Pandas Floating point precision in DataFrame.to_csv

http://stackoverflow.com/questions/12877189/float64-with-pandas-to-csv

What does R (or others) do?

Comment From: pmorissette

Hey all,

I just started using Pandas a few days ago and ran into a related issue.

Basically I am reading in data from a .csv file. I have been writing some unit tests and was getting some errors because my expected values were different from the ones I calculated in Excel. At first, I assumed it was due to rounding but when I inspected my data frame, I realized that I was getting errors because of floating point issues. Basically, an input price of 7.34 was now 7.3399999999999999 (I am working with stock prices).

I was just wondering what the recommended way of dealing with this is, if any? Should I be converting my data frame to another type once imported?
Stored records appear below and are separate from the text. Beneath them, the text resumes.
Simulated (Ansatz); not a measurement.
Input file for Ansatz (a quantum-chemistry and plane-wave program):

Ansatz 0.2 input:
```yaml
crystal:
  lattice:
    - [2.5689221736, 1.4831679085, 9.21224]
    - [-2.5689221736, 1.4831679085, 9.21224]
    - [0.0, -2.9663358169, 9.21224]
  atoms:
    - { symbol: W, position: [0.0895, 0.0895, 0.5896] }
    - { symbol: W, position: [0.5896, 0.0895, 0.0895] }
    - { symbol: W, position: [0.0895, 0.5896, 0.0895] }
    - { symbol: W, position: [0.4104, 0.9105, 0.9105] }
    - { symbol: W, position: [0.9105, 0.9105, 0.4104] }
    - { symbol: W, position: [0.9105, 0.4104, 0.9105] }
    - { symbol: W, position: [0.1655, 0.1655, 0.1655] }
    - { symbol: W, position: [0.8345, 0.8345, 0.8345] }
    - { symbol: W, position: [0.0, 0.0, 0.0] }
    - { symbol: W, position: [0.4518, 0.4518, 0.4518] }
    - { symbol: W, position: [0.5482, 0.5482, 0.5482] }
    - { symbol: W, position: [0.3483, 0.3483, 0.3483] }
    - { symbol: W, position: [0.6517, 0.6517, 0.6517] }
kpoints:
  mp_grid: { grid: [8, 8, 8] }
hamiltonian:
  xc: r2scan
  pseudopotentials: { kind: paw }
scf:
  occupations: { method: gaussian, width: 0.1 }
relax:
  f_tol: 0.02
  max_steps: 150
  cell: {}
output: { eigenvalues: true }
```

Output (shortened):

Thanks in advance for your help and great job on this solid library.

Comment From: wesm

It seems that CPython does a better job of float formatting than NumPy. I'll see what I can do

Comment From: wesm

I can't manage to find a standalone reproduction of this. The csv module uses str (via PyObject_Str) to format the numbers, and that appears to work fine on numbers like 0.085 or 7.34. If someone can post an example illustrating this breaking down, I'll see what I can do

Comment From: adamobeng

I think I've been able to reproduce this:

    df = pa.DataFrame({'float' : [9.728141, 4.810295]})
    df.to_csv('floats.csv')

floats.csv looks like:

,float                                                                                                                                                                 
0,9.7281410000000008
1,4.810295

Comment From: wesm

What OS/Python/NumPy combination are you using?

Comment From: adamobeng

uname -a

 Darwin boron 12.2.0 Darwin Kernel Version 12.2.0: Sat Aug 25 00:48:52 PDT 2012; root:xnu-2050.18.24~1/RELEASE_X86_64 x86_64

sys.version

'2.7.3 (default, Nov  3 2012, 17:31:26) \n[GCC 4.2.1 Compatible Apple Clang 4.0 ((tags/Apple/clang-421.0.57))]'

np.version

1.6.2

Edit: This does not happen (i.e. the output is as expected) on an EC2 node running starcluster with:

uname -a

Linux master 3.0.0-14-virtual #23-Ubuntu SMP Mon Nov 21 21:09:11 UTC 2011 x86_64 x86_64 x86_64 GNU/Linux

sys.version

'2.7.2+ (default, Oct  4 2011, 20:06:09) \n[GCC 4.6.1]'

np.version

'1.6.2'

Comment From: wesm

Urgh I've dug down into the belly of the Python interpreter and believe that the formatting is eventually happening in the C stdlib, which means that Linux and OS X (BSD) have slightly different implementations. This is annoying is crap.

Comment From: adamobeng

If I understand correctly, the problem comes from trying to write the underlying ndarray directly.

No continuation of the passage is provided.